We are attending the Commercial UAV Expo 2023 in Las Vegas, NV. Visit us at booth #332!

State of the Art in 2D Real-Time Object Detection

Object detection is the ability to determine “what” an object is and “where” it is in an image, video, or other type of sensor data. It is critical for a variety of robotics and AI applications because it allows these systems to process and understand large amounts of data automatically. For example, object detection could be used to automatically find asset defects in hundreds of hours of utility inspection video or help rescue workers rapidly locate survivors in a search and rescue mission by processing multiple input video streams in parallel. In robotics applications, such as for autonomous vehicles or drones, object detection is critical for the robot to understand and interact with its surroundings safely and effectively. 

Object detection can be performed on both 2D sensor data, such as cameras, and 3D sensor data, such as LiDAR, and is not always required to be real-time. However, in this article we are going to focus on real-time 2D object detection and leave the exploration of more advanced 3D methods to a future post. We do this for the following reasons:

  1. 2D sensor systems are becoming cheaper, more powerful, and more ubiquitous than ever before. A huge number of applications use 2D data, making 2D object detection algorithms increasingly relevant and popular. 
  2. The “where” of 3D object detection can be accomplished in many cases with 2D object detection methods. Why? Depth values (or z-coordinates) for each pixel can be estimated using 2D sensor data, e.g. through SLAM or stereo vision techniques, rather than measured directly using 3D sensors. This often makes it possible to transform results from the output of a 2D object detection method directly into a 3D positional estimate for an object with reasonable accuracy.
  3. There is already so much information content available in 2D sensor systems that accurately determining “what” an object is often doesn’t improve significantly with the addition of 3D data. Additionally, acquiring and using 3D data comes at a steep cost: fusing 2D and 3D sensor data is computationally expensive, inference times are exponentially slower than for 2D data, and the power requirements can make 3D data acquisition impractical. 
  4. Real-time or “online” inference is often required for robotics and much of the work we do at Adinkra. While we will touch on a few of the latest methods that are maturing rapidly, but not real-time, our main focus will be on evaluating algorithms that can be deployed today for these applications.

Let’s jump in!

How Does Object Detection Work?

Let’s review how object detection works. In a nutshell, object detectors aim to identify patterns inside images and generalize these patterns to make predictions on new data. However, because the patterns describing real-world objects are often complex, it is usually required to extract and learn such patterns automatically. This is most commonly achieved today with a type of machine learning called deep learning. Deep learning models are trained on a large data set of example images and objects so they can learn to identify useful patterns for making new detections at runtime.

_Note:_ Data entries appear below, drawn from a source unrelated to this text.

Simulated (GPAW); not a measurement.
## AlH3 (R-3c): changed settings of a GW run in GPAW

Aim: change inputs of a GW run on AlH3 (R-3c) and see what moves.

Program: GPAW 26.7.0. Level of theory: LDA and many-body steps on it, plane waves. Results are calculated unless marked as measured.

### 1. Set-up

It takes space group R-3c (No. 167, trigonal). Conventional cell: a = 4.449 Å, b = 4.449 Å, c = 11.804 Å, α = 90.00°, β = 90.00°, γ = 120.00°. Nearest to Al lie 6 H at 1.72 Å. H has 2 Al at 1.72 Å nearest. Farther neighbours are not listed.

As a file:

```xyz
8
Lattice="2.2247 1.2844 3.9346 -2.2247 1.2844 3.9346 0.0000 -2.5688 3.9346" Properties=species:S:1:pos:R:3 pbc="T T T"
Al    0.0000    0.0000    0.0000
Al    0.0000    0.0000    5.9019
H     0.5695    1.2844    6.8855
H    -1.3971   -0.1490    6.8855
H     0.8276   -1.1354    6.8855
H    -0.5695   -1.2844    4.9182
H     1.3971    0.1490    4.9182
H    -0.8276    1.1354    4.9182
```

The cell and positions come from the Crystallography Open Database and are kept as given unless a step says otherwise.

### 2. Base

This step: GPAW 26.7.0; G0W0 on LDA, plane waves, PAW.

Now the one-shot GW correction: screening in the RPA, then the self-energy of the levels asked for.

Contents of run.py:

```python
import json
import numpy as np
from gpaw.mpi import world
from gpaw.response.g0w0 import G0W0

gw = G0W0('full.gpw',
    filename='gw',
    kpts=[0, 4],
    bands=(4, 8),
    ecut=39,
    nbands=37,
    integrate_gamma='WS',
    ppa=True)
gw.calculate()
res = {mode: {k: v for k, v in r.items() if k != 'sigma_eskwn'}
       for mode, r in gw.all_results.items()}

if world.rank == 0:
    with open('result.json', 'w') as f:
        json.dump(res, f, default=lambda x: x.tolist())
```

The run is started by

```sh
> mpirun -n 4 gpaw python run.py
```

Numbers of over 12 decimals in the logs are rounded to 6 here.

Training a model usually requires collecting a data set of images and manually identifying and locating the objects in that image through a process called data labeling or data annotation. These labels help the algorithm learn to distinguish patterns unique to those objects from other patterns in the environment. An example of a common labeling scheme with simple rectangular boxes (called bounding boxes) is shown in Fig. 1. 

Fig. 1: Objects are identified and localized in the image with boxes called bounding boxes for the training set.

It is important to note that there are often a huge number of labels and examples needed (often 10,000+ image examples per object category) for these algorithms to generalize well enough to be useful in the real world. These data requirements can make training deep learning models an expensive and challenging task. Many techniques, such as synthetic data generation, proactive learning, and auto-annotation, have therefore been developed to speed up the labeling process. 

Types of Object Detectors

Convolutional Neural Networks

Most of the state-of-the-art object detectors in use today are based on Convolutional Neural Networks (CNNs). CNNs automatically extract features such as edges, corners, or regions of interest which have proven useful as learned patterns on object detection tasks. Their key innovations are the mathematical convolution operation (giving them their name) which allows for nearby pixels to be analyzed together when learning features, as well as a parameter-sharing constraint allowing useful features learned in one part of an image to be used for other parts of the image. There have been many other notable architecture and algorithm advancements using CNNs which still make them competitive and effective object detectors today. 

Single-Stage Detectors

Single-stage detectors are a type of architecture based on CNNs that tends to be simpler and run faster than their two-stage counterparts, albeit at the cost of some accuracy. The detector uses a CNN to extract so-called feature maps (i.e. learned patterns) from the image, and then uses these to find and classify bounding boxes. Among some popular one-stage detectors are YOLO (You Only Look Once), SSD (Single-Shot Detector) and RetinaNet, with YOLO being one of the most widely used base architectures for real-time object detection applications. 

Fig. 2: Single-stage object detection is faster and simpler, but at the cost of some accuracy. This figure shows bounding box priors for the evaluation but there is a movement to push toward so-called anchor free methods, such as with YOLO-X variants.

Two-Stage Detectors

Two-stage detectors work similarly to single stage ones, except there is an extra step to propose candidate regions of the image that may contain objects prior to refining bounding box coordinates and classifying them. This results in slower inference speeds, but higher object localization and recognition accuracy. The method of proposing regions often contains convolutional layers, but not always. Some common examples of two-stage detectors include Region Convolutional Neural Networks (R-CNN), Faster R-CNN, Mask R-CNN, and Granulated R-CCN (G-R-CNN).

Fig. 3: Two-stage object detection involves first proposing a region of interest before refining and classifying the bounding box for an object.


By the end of 2020, object detection was starting to be taken over by transformer architectures, beginning with the introduction of DEtection TRansformers (DETR). DETR showed improved performance on object detection tasks as compared to pure CNNs since the convolution operation works only on local neighboring pixels and thus misses the global information available from other pixels in the image. DETR uses the self-attention capabilities of transformers to capture these long-range correlations between pixels, providing significant improvements for localizing and identifying objects. This method also simplified architectures by removing the need for anchor boxes, non-max suppression, and region proposals.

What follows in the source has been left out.